BALTIMORE, MARYLAND 
FRIDAY, 21 JULY 2000 

 

Today:  Dot.Com Dollar

In Today's Daily Reckoning:

*** Today just happens to be Mr. Paul Reuter's birthday. 
So, I will begin this installment of the Daily Reckoning 
with a headline from the news service he began more than 
a century ago:


"Stocks Soar on Tech News, Greenspan Cheer"


*** The tech news to which Mr. Reuter's employees refer 
was an increase in IBM earnings. Sales have gone down at 
Big Blue for 3 quarters in a row, but profits went up. So 
investors were excited and bid up the stock - lifting the 
Dow substantially.


*** Mr. Greenspan's cheer, meanwhile, came from his 
Congressional testimony, in which the Fed chief said he 
saw no decline in productivity and from which analysts 
concluded that he was not likely to hike rates again next 
month.


*** On the strength of these two inconsequential bits of 
information investors drove the Dow up 147 points - 
leaving it above its most recent rally peak...and further 
confusing the bear market outlook.


*** The Nasdaq responded positively too - rising 128 
points, leaving it in the black for the year...by 2.83%.

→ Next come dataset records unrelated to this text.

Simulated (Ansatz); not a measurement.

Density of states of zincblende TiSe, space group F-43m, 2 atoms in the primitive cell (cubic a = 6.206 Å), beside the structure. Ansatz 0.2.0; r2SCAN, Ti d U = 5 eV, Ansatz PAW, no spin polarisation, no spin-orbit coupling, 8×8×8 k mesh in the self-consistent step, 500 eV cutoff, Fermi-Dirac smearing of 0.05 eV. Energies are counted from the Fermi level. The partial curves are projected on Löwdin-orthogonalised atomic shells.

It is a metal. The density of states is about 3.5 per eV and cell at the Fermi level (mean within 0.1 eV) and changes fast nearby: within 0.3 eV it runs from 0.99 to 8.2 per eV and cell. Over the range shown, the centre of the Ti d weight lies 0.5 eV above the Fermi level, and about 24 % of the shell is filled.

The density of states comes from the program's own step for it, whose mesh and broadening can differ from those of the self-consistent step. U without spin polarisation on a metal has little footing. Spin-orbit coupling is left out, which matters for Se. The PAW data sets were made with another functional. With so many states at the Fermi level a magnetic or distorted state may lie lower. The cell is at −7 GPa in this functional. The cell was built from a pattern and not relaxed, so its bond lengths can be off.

*** The summer fun was widely shared. 1698 stocks 
advanced on the NYSE. Only 1138 fell. 69 hit new highs. 
Only 47 hit new lows.


*** Bonds rose too - the bond vigilantes have decided to 
stop worrying and join the fun. 


*** And gold rose a little, up 80 cents. Platinum rose 
$10.90 


*** Last, and perhaps most important, the dollar bucked 
the trend and fell. I thought the dollar had topped out 
back in the middle of May. The dollar index hit 112.08 on 
May 17 and then fell to 105.12 on June 8. Since then it 
has been coming back, reaching 109.65 two days ago and 
threatening to put in a new top. But yesterday, it fell 
back...confirming, at least for the present, that the 
dollar has joined what Richard Russell calls "the Top Out 
Parade."


*** Marc Faber notes that, in this market, even stable 
'old economy' companies are getting tossed about like a 
peanut at sea. "Procter and Gamble, for example," says 
Faber "was rising rapidly and reached a high of US$118. 
Just six months later, its stock price has been halved. 
And Circuit City: in mid-May of this year, its stock 
fetched US $64; then, barely a month later, it had fallen 
to US$35. Or consider Office Depot: it reached a high of 
US$26 last summer. Then it slid to around US$10, and 
although it recovered to US$15 in mid-April. It is now at 
US$6." 
(see: I Know that I Don't Know... Socrates 470-399 B.C. 
http://www.dailyreckoning.com/body_headline.cfm?id=257)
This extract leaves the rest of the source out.